2.3 Homogeneous differential equation

  Differential Equations

A differential equation of the form $$\frac{{dy}}{{dx}} = \frac{{f(x,y)}}{{g(x,y)}}$$ where $f$ and $g$ are homogeneous functions of same degree in $x$ and $y$, is the homogeneous differential equation.

The solution of homogeneous differential equation can be find out by putting $y=vx$ or $x=vy$ in the given differential equation where $v$ is some unknown function.

This substitution is done to transform the given equation to a variable separable form and solution can be found out by separating the variables and then integrating it.

Question 7. Solve $$({x^2} - {y^2})dx + 2xydy = 0$$ Given that $y=1$ when $x=1$.

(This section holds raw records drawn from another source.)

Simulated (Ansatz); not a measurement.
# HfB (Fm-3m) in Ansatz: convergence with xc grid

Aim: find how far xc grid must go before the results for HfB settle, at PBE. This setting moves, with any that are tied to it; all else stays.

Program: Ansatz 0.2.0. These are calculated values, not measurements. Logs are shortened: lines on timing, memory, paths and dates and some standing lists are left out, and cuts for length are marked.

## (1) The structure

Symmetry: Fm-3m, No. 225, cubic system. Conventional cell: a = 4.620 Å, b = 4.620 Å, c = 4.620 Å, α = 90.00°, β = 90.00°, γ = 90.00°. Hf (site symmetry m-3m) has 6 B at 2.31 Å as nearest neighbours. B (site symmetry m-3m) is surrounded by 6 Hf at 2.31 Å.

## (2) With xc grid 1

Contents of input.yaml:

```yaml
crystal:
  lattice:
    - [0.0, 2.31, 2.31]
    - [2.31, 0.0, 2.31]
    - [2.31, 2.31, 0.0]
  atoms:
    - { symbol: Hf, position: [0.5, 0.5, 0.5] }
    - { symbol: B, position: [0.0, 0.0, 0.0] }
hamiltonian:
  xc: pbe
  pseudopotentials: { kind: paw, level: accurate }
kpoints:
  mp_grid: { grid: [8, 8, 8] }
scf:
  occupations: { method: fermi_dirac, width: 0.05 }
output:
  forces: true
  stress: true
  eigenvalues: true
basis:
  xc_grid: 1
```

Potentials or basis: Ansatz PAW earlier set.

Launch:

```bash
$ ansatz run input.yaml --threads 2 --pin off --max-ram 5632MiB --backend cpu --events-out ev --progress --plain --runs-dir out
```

Solution: $$\frac{{dy}}{{dx}} = - \frac{{{x^2} - {y^2}}}{{2xy}}$$

Put $y=vx$, we get $$\frac{{dy}}{{dx}} = v + \frac{{dv}}{{dx}}$$$$\Rightarrow v + x\frac{{dv}}{{dx}} = - \frac{{1 - {v^2}}}{{2v}}$$$$\Rightarrow \int {\frac{{2v}}{{1 + {v^2}}}dv = - \int {\frac{{dx}}{x}} }$$$$\Rightarrow \ln (1 + {v^2}) = - \ln x + c $$

At $x=1$, $y=1$. Put in $y=vx$, we get $v=1$. Therefore, $$\ln (1 + {1^2}) = - \ln 1 + c$$$$c = \ln 2$$ $$\therefore \ln \left\{ {\left( {1 + \frac{{{y^2}}}{{{x^2}}}} \right) - x} \right\} = \ln 2$$$$\Rightarrow {x^2} + {y^2} = 2x$$